Please note that the format of the compu* files
has changed, so setup files from older version of MORGAN
will not work.

This README file contains:
  A. To install the ibd_haplo program within your MORGAN-3
  B. Running the program on the Gold test examples (and your examples)
  C. Running the program on your test examples:
  D. Details of input files for examples
  E. Details of output files for examples
  F. A note on the python script pairwise.py
-----------------------------------------------------


A. To install the ibd_haplo program within your MORGAN-3:
-----------------------------------------------------

0) Download and install your MORGAN-3
   In the main MORGAN-3 directory you will say
         make morgan.gcc.dbg
   (Of course, you may use any of the morgan make options, but
      I always use this one)

1) Untar the ibdhap_prog.tar.gz file within your main MORGAN-3 directory.
   This will create a subdirectory IBD_Haplo, which contains a Makefile
   and four *.c source code files.

2) cd into the IBDHAP_PROG subdirectory;
   then 
         make ibd_haplo.gcc.dbg
   Note 1: it is probably advisable to use the same make option as in step 0
   Note 2: you will likely get a lot of warnings of the form
    ../Makefile.progs:188: warning: ignoring old commands for target `.cc.dml'
    You can ignore these; they come about because we have only one main
       program in this subdirectory

3) To remove the executable either simply
        rm ibd_haplo
   or
        make myclean
   Note:  You MUST do this if for any reason you remake the rest of
     your MORGAN-3.  The general "make morgan" commands will not
     clean and remake the ibd_haplo program, so library links will
     be incorrect. i.e. if you redo step 0, you MUST remove the
     ibd_haplo executable and redo step 2.

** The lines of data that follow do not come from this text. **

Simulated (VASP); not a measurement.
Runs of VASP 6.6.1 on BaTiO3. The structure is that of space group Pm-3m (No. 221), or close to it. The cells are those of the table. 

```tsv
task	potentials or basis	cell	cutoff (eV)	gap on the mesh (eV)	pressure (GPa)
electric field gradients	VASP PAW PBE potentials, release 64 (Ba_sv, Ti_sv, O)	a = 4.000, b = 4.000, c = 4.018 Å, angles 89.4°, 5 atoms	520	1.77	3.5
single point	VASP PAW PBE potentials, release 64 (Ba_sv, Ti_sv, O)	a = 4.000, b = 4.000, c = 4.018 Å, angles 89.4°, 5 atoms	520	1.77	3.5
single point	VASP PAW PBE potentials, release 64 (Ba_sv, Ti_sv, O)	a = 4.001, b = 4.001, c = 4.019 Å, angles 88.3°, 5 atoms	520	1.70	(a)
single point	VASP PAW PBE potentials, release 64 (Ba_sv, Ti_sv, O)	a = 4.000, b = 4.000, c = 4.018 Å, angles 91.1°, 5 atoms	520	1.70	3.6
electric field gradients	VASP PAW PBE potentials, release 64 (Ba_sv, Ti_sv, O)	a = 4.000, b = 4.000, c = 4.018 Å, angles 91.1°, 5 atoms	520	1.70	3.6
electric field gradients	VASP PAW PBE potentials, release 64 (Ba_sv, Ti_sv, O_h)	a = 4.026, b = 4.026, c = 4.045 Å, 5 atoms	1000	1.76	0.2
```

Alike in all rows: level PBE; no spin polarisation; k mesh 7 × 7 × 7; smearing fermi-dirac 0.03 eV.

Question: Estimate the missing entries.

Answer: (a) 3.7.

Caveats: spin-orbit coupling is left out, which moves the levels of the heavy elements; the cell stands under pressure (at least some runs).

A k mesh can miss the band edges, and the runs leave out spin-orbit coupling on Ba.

     --------------------------------------------------------------
B.  Running the Gold test examples;

    Similarly to other MORGAN programs, the IBD_Haplo directory 
    includes a Gold subdirectory, which actually includes this README file.

    1. There are currently 4 examples, 
        (i) for 4 sets of 4 haplotypes;                      ibd_haplo_gold
       (ii) for 4 pairs of individuals with genotypic data:  ibd_geno_gold
      (iii) same as (ii) bt data input as haplotypes         ibd_hapgen_gold
       (iv) for 4 pairs of individuals with partially phased
             genotypic data:                                 ibd_pphas_gold 
             (there are currently no gold output files for this example,
             but the parameter files are provided)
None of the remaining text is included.